Under the Full Down Payment (FDP) scheme, an immediate payment of INR 50 lakh is required. With an 8% rebate, the net FDP amount is calculated as:
\[
\text{Amount paid under FDP} = 50 \, \text{lakh} - 8\% \times 50 \, \text{lakh} = 50 \, \text{lakh} - 4 \, \text{lakh} = 46 \, \text{lakh}
\]
The Deferred Payment Plan (DPP) involves payments spread over 3 years. These future payments will be discounted to their present value using a 10% annual discount rate.

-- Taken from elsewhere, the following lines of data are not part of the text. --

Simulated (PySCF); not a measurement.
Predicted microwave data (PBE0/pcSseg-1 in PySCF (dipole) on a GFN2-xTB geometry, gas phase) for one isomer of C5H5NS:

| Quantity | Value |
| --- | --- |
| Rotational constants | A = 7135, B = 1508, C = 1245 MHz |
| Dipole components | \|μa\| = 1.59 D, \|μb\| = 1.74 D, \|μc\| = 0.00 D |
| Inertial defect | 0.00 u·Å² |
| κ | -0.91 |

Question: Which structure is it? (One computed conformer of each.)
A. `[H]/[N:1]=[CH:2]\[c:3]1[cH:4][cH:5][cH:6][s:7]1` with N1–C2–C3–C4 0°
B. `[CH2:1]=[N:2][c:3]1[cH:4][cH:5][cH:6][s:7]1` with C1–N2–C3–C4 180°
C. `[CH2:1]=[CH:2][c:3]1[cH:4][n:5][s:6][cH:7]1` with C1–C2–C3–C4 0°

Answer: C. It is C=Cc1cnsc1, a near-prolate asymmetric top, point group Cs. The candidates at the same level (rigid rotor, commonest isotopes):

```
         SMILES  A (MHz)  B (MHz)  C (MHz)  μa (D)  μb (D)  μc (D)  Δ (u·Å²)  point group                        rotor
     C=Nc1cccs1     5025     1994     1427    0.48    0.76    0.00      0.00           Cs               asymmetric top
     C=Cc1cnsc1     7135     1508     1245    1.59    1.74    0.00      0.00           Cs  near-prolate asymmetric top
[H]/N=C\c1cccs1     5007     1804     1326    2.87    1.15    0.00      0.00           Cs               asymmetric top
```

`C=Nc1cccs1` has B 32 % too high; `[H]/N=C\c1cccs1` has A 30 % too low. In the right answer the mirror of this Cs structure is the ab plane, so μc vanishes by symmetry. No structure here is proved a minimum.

Step 1: The booking payment of INR 10 lakh, made immediately, has a present value of:
\[
PV_{\text{Booking}} = 10 \, \text{lakh}
\]
Step 2: The payment of INR 15 lakh due after 1 year has a present value of:
\[
PV_{\text{Year 1}} = \frac{15 \, \text{lakh}}{(1 + 0.10)^1} = \frac{15}{1.1} = 13.64 \, \text{lakh}
\]
Step 3: The payment of INR 15 lakh due after 2 years has a present value of:
\[
PV_{\text{Year 2}} = \frac{15 \, \text{lakh}}{(1 + 0.10)^2} = \frac{15}{1.21} = 12.40 \, \text{lakh}
\]
Step 4: The payment of INR 10 lakh due after 3 years has a present value of:
\[
PV_{\text{Year 3}} = \frac{10 \, \text{lakh}}{(1 + 0.10)^3} = \frac{10}{1.331} = 7.52 \, \text{lakh}
\]
Step 5: The total present value of the DPP scheme is the sum of all individual present values:
\[
PV_{\text{DPP}} = 10 + 13.64 + 12.40 + 7.52 = 43.56 \, \text{lakh}
\]
Step 6: The customer's savings by choosing the DPP scheme over the FDP scheme are:
\[
\text{Savings} = 46 \, \text{lakh} - 43.56 \, \text{lakh} = 2.44 \, \text{lakh}
\]
Conclusion: Opting for the DPP scheme over the FDP scheme results in a customer saving of INR 2.44 lakh.